Surfing at lastMarch 2nd, 2009 | Posted by in 11-Australia
Who said surfing was easy? I though I’d save us some cash and go down the self-taught route – sure it can’t be that hard – only to discover weeks later that I was getting absolutely nowhere, not even a knee on the board let alone my two legs.
So, while in Byron Bay Sam and I had a three hour surfing lesson on boards the width of an elephant, both of us stood up on our first attempt. Later I showed the instructor my board and he laughed and asked if they sold me a snorkel as well. I thought that cheeky f**ker I’ll show him. Determined to prove a point, I went out that same evening for a few hours and eventually caught a large wave and was straight up on the board. All the lads were on similar boards so if they could do it so could I – it just took a little longer!
If you’re piss’n around in training waves you have no hope of standing on a small board, but with the larger waves you get the speed and you’re away. It wasn’t all glory, I have far too many bruises and cuts to prove my efforts – the board doesn’t half hurt when you’re being tumbled with it like a washing machine.

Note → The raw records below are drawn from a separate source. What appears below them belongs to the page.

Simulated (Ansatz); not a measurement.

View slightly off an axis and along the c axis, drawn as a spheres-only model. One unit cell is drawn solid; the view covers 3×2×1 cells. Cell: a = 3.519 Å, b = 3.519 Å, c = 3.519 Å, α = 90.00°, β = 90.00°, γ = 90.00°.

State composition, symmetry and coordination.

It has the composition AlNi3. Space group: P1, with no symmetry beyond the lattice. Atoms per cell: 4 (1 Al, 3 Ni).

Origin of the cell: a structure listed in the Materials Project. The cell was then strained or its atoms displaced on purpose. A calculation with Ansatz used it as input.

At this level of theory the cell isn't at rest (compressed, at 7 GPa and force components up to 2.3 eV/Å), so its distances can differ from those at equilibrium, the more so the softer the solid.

Sam took these few pics when I first managed to surf and I’ve improved no end since which you’ll see in the last few. We’ve been to some 10 different surfing beaches along the coast to try out the different waves and swells. The best was Garie Beach in The Royal National Park (the last few pics), absolutely awesome. The waves were averaging 10–12ft and if you fell off it was hell – tumbled for a good 10–15 feet.
If anybody out there is planning on learning to surf, get some lessons and it will save you so much time and effort. I can now see why so many people are addicted, catching and surfing a wave is one hell of a buzz!